By Steve Scherer and Anthony DiPaola
April 11 (Bloomberg) -- Sicilian Mafia boss Bernardo Provenzano was arrested in an abandoned country house above his native town of Corleone after almost 43 years as a fugitive, police and magistrates said.
Provenzano, 73, had been the boss of bosses of the Sicilian mob, known as Cosa Nostra, since the previous Don, Salvatore Riina, was captured in 1993. He was Italy's most wanted fugitive.
``Provenzano is a very important criminal boss and his capture is of extraordinary importance,'' said Gian Carlo Caselli, Palermo's former chief prosecutor who oversaw Riina's arrest. ``But let's not forget that the Mafia isn't just one boss, it's an organization whose history shows that it's able to survive the capture of its most prestigious leaders.''
Provenzano has been convicted in absentia and given life sentences for several murders, including those of magistrates Giovanni Falcone and Paolo Borsellino in 1992. Provenzano is one of the men responsible for the rise of the Corleone family to the apex of Cosa Nostra, and earned the nickname in his youth of ``the tractor'' because he mowed down everything in his path.
``This is a great victory for the state,'' said Maurizio De Lucia, one of the Palermo prosecutors involved in the arrest. ``It wasn't acceptable that after almost 43 years this man was free.''
`Godfather'
Palermo prosecutors De Lucia, Michele Prestipino, and Antonino Di Matteo have led the search for the boss from Corleone, birthplace of Mario Puzo's fictional ``Godfather,'' for about a decade. Provenzano was the undisputed leader of Europe's most powerful crime syndicate, suspected of having about 5,000 members, they said.

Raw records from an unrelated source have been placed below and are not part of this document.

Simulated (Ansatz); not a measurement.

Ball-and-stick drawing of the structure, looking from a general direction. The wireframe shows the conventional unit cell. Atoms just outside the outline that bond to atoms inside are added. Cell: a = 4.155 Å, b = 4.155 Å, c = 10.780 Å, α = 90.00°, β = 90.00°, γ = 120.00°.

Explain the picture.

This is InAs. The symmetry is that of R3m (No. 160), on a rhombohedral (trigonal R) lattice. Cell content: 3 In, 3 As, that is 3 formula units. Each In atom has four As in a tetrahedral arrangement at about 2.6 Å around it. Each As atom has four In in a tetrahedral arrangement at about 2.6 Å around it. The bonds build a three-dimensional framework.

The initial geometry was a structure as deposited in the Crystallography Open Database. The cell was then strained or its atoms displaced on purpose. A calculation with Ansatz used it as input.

Provenzano's arrival at the Palermo police station was accompanied by a mob of law enforcement officials rejoicing and citizens shouting ``Assassin!'' The first glimpse of Provenzano was of a grey-haired, stocky man wearing glasses, jeans and a flannel shirt. The only photo police had of him dated back to 1959, when he was 26 years old.
Police finally tracked him down by following his laundry, which the mother of his two sons, Saveria Palazzolo, had sent him from her home in Corleone, just two kilometers (1.2 miles) away, Italy's chief mafia prosecutor Piero Grasso told reporters in Rome.
``When we saw a hand reach out of the house for the laundry, we moved in,'' Grasso said. Provenzano had developed a mafia mail service in order to deliver his orders and receive information from other mobsters. The old typewriter he used to type his messages was found in his hideout, along with several unsent messages, Grasso said.
Elections
Politicians who spent the night waiting for results in Italy's national election unanimously welcomed the news and praised the work of the police forces and investigative magistrates. That's after a campaign in which the problem of organized crime in southern Italy was ignored by the two candidates for prime minister, Romano Prodi and Silvio Berlusconi.
Prodi declared victory after having won the Chamber of Deputies by 25,000 votes. While the Senate is still unclear, the count appears to favor a two-seat majority for Prodi. As Italy's government changes, so does the leadership of Cosa Nostra.
Provenzano was probably the last of his generation of bosses from Corleone. Born on Jan. 31, 1933, the third of seven brothers, the future boss of bosses never finished second grade. Instead, he followed his father and toiled the rocky fields around Corleone, according to Ernesto Oliva and Salvo Palazzolo's short biography ``L'Altra Mafia.''
The Massacre
The Corleone family began its rise within Cosa Nostra with the Lazio Street Massacre of 1969, and Provenzano was chosen to lead the hit to take out Michele ``the Cobra'' Cavataio. Cosa Nostra's high commission wanted him out of the way in order to end the first so-called mafia war and consolidate power in Palermo, Sicily's biggest city.
Provenzano, then 36, and four other men carrying machineguns and pistols entered the two-story office building dressed as police, according to a report by Italy's Antimafia Commission.
Cavataio was the most feared gangster of his time. His nickname ``the Cobra'' came from his favorite firearm, the Colt Cobra, a six-shot revolver. It was the same brand of pistol Jack Ruby used to kill John F. Kennedy's assassin, Lee Harvey Oswald. Cavataio, though skilled, was no match for Provenzano.
After a shootout that left 200 bullet casings on the floor and four people dead, including one of Provenzano's gang, ``an unreal silence fell upon the room,'' according to Giuseppe Calderone, a mobster who turned state's witness and told the story to magistrates 20 years after the crime. ``They could hear the cars passing by on the street outside.''
The Cobra
Cavataio played dead, and then turned on Provenzano with his Colt Cobra in hand. There was only a click. He had finished his bullets, Calderone said. Provenzano then tried to shoot him with his machinegun. That was jammed. Provenzano used the butt of his gun and his feet to knock Cavataio unconscious, and then his pistol to finish him off, Calderone said.
It was the story of this crime, and others before it, that earned Provenzano his nickname ``the tractor,'' or ``u tratturi'' in Sicilian dialect. It was a turning point in his Mafia career that earned him the kind of fear and respect needed to become a boss within Cosa Nostra, Calderone said.